To use this with the New York Times API, for example, which doesn’t support JSONP, we instead make a JSONP call to a proxy on our own Berkeley servers and that proxy makes the call to the New York Times and then responds using the JSONP callback standard described above. We just need to pass the URL of the New York Times API and all the query parameters as parameters to the proxy.

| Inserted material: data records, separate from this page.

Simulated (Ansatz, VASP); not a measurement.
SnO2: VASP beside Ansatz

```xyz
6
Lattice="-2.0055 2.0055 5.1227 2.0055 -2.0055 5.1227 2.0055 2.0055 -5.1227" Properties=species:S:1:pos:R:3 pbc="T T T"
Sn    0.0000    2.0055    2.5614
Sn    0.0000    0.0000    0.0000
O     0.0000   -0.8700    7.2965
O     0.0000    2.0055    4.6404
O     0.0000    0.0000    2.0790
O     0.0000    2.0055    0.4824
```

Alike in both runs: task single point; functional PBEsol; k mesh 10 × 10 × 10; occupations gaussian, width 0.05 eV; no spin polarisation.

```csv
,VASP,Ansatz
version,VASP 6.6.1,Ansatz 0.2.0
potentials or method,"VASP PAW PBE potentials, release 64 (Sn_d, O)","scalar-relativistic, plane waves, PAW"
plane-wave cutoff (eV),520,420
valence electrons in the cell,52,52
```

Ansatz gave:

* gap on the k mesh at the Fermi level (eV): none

var query = $('#search').val();

var apiKey = 'yournytimesapikey';
var proxyUrl = 'http://courses.ischool.berkeley.edu/path/to/proxy.php';

$.getJSON(proxyUrl + '?callback=?', {"url": 'http://api.nytimes.com/svc/timestags/suggest', 
                                     "query": query, 
                                     "api-key": apiKey}, 
 function(json){
    console.log(json.results);
});

The full sample page is in the iolab10 repository, including the full path to the PHP proxy that we’re running and even a sample NYTimes API key. We’ve also made the PHP code for the proxy available in case you want to inspect it or modify it for your own purposes. (If you install and run the proxy on the same domain that your page runs on you don’t even need to use JSONP!)

A couple of caveats:

  1. If you’re using JSONP from a content script in a Chrome Extension (or from a Greasemonkey extension, for that matter), you’ll receive an error that a function named json123456789 (or some similar nonsense name) doesn’t exist. This is because jQuery created the callback function in its own sandboxed area, but when the script was inserted into the page it called a function in the original window context. To work around this, cross-domain requests in Chrome Extensions shouldn’t use '?callback=?' and should be made from the background page or a pop-up page with cross-domain permissions declared in the manifest. (For more detail, see the relevant Chrome Extensions documentation.)
  2. When you pass a URL to the proxy as the ?url= parameter, the URL itself shouldn’t include the parameters you’re passing on to the API, those parameters should just be additional parameters to the proxy page. Really, this just means that you should use an ampersand for the first parameter to the API. For example, call proxy.php?url=http://example.com&param1=value1&param2=value2 rather than proxy.php?url=http://example.com?param1=value1&param2=value2.
  3. There are potential security implications here that we haven’t gone into yet. Requests through a PHP proxy on Berkeley servers may be logged by Berkeley, which you might not want (particularly if you’re passing a key, password or other secret data). And if the address for your (or our) proxy becomes widely known, it could be abused by others for denial-of-service or other malicious purposes.